“Human lives are not pieces of string that can be separated out from a knot of others and laid out straight. Families are webs. [It is] impossible to touch one part of it without setting the rest vibrating, impossible to understand one part without having a sense of the whole.”¹
This is as true in the past as it is in the present. Not only because of the interconnectedness of family members, but because like it or not the actions of the past affect life in the present:
- My paternal 2nd great-grandmother died when my great-grandmother was five years old, the oldest of three daughters. Her immigrant father remarried two years later and his new wife gave birth to a son the following autumn. My great-grandmother married at sixteen and had three children in six years. She and her husband divorced and she gave their children away. My grandmother, the only child who stayed with family, was given to her paternal grandmother. That grandmother was widowed, having lost her alcoholic husband to suicide. My grandmother’s poetic reference to her grandmother was that she was “of the old world”, teaching my grandmother to cook and sew and care for a home. My grandmother married at 19 and had four children in five years before divorcing her absentee husband. What did each of these women learn about family? What part of the web did they pass on to their children?

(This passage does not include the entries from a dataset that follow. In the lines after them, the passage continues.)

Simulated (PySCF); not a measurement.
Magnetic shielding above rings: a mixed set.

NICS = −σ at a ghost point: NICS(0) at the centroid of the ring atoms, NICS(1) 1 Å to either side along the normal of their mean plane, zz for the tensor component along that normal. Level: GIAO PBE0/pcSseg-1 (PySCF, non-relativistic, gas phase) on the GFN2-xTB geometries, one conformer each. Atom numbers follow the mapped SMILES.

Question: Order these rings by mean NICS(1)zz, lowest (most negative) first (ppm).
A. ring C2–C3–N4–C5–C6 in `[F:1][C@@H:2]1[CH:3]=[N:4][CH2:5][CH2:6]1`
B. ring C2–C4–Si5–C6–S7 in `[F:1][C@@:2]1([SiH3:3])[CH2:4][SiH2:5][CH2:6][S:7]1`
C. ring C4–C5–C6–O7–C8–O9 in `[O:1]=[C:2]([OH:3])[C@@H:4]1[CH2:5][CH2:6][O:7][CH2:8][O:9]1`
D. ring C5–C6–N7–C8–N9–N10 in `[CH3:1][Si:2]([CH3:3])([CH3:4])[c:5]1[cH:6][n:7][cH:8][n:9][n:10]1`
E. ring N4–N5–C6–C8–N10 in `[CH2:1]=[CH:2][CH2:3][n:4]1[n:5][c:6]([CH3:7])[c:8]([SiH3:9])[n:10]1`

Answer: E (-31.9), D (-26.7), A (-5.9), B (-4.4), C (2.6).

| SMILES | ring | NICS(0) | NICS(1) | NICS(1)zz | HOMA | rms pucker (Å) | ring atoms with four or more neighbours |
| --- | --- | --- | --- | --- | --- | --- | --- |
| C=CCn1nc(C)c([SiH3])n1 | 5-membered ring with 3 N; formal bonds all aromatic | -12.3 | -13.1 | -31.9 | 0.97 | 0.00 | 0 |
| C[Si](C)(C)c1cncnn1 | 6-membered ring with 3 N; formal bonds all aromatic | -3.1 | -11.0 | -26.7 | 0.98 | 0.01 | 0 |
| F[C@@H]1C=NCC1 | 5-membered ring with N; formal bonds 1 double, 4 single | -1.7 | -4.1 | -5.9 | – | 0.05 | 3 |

- My maternal 2nd great-grandmother left Sweden at 16 and married within three years of her arrival. Her husband was a seaman so she was, in many respects, a single mother. Her daughter (my great-grandmother) married at 19 and had three children in six years. Her in-laws were excessively interested in the upbringing of those children. Her husband sought a divorce, during which he had my great-grandmother committed to an asylum. The children, my grandmother among them, remained in the custody of their father. As a result my grandmother’s parents could not, forever after, be in the same room. What did each of these women learn about family? What part of the web did they pass on to their children?
The web woven by my family continues to grow, every ‘string’ causing vibrations that impact the others. Positive or negative, each impact permeates the whole of our family. How will our trials and errors, triumphs and failures, joys and miseries impact the whole of our web? Only time will tell.
¹ from The Thirteenth Tale by Diane Setterfield.